Serving as the poetry arm of the Field Work Program here in SLC, Katherine Coles has worked hand in hand with local scientists to merge science and poetry.

Greater than the Sum of our Parts: The Field Work Program’s Interdisciplinary Enrichment

Art

In the spring of this year, multiple institutions, organizations and academic individuals across Salt Lake, pooled their resources and disparate knowledge bases to cooperate in a pilot program called Field Work: Aligning Poetry & Science. The program aims to explore the ways that the language of poetry and the language of science might work together to engender something greater than either could manage alone. Funded by the Institute of Museum and Library Services, Field Work brought together the Salt Lake Public Library, the Natural History Museum of Utah, the Poet’s House library in New York, many local scientists, and many local poets including our own nationally renowned Katherine Coles.
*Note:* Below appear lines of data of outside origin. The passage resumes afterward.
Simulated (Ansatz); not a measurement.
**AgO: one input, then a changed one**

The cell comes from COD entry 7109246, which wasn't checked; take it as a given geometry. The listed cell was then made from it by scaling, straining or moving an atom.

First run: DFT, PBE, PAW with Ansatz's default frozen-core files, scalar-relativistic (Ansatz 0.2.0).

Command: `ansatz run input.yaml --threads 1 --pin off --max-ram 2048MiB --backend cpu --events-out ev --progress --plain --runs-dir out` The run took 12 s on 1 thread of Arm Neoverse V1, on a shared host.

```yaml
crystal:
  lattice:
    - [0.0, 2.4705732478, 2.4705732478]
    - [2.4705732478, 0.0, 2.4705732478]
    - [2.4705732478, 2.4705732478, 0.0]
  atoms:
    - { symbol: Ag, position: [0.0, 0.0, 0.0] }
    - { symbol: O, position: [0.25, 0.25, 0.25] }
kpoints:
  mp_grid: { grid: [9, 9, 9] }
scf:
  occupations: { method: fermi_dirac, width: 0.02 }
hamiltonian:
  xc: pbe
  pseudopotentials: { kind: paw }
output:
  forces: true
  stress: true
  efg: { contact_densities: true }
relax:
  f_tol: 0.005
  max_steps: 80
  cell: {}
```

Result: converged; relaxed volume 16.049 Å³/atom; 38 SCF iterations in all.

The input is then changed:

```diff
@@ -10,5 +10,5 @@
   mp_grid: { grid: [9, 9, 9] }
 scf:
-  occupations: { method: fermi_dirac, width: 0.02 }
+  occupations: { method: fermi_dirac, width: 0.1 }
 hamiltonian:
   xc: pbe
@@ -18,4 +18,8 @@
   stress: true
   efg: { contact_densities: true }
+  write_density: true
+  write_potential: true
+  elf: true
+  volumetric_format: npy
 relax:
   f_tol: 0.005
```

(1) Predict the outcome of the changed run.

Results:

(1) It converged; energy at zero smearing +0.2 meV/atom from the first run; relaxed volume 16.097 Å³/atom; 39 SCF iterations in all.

We all have something to learn from each other. Lee Briccetti, Executive Director of the Poet’s House of New York City, one of the world’s great poetry libraries, says, “Poetry and science both, in their own ways, help us to observe and articulate with precision—to imagine and be in the world.”

The Field Work program ran from early spring through the first week in December and included a wide variety of readings, workshops and a nature hike. Events like Make Your Own Field Journal, Nature Poetry Writing, and Plant Pressing & Nature Sketching saw healthy turnouts. There was even a Fieldwork Storytime event for younger children. “The NHMU’s four-week series, where participants went out into nature with scientists then worked on field journals with artists and bookmakers, was great,” says Coles. “And I especially enjoyed the poetry/science cafes, which brought poets and scientists into direct conversation. The audiences, which were large, loved these.”


“Poetry and science both, in their own ways help us to observe and articulate with precision.”

The Field Work program aims to find common ground between the worlds of science and poetry.
Illustration by Jordan Peterson

Scientists and poets would pair off and cohost these particular events, which, as Briccetti says, obliged these practitioners to “step outside their specialized language to find a more collaborative way of communicating.” NHMU Public Programs Manager Colleen McLaughlin, who oversaw the first two of these Science Cafes, explains that “by pairing a scientist and poet who were exploring the same topic through a different lens, we hoped to illustrate the intersection of poetry and science and the synergies that exists between two different disciplines,” McLaughlin says. “The result was […] thought-provoking and accessible.” Already, the success of these Science Cafes has led to their format being replicated by other organizations here and in other cities.

Looking back on the events the organization hosted both in SLC and Milwaukee, representatives from the library and the history museum had nothing but praise for the Field Work initiative. Audience feedback was equally positive. Tommy Hamby coordinated the events held at SLCPL. The audience was “engaged in ways they didn’t realize were available to them,” says Hamby. “Something magic (for lack of a better word) happens when a scientist is invited to relate their work to poetry and a poet relates their work to science—it’s remarkable.”

“We had never done a program like this before,” says McLaughlin. “Participants loved it, and reported to us that they enjoyed being stretched to do something new, [being] exposed to new perspectives and [being] given the opportunity to see connections between science and poetry. Field Work also gave us the opportunity to reach out to a broader new audience who may not be regular museum goers. That was a great benefit of the program.”


“Something magic … happens when a scientist is invited to relate their work to poetry and a poet relates their work to science.” 

Although Field Work’s first run of events has ended, this was just a pilot program, and the success it had—both here and in Milwaukee, will hopefully lead to more cities taking on the challenge of this interdisciplinary approach to public events in the future. 

Interested parties can still visit Poetry Path that bears the indelible mark of the Field Work initiative’s impact on our city. Curated by Katherine Coles, this series of poetic excerpts engraved on large stones lines the section of the Bonneville Shoreline Trail starting from the Natural History Museum of Utah. With excerpts from poets such as Octavio Paz, Simon J. Ortiz and Frank Bidart, the Poetry Path is the ethos of the Field Work program set in stone … and given the nature of this issue of SLUG I hope you’ll excuse the pun!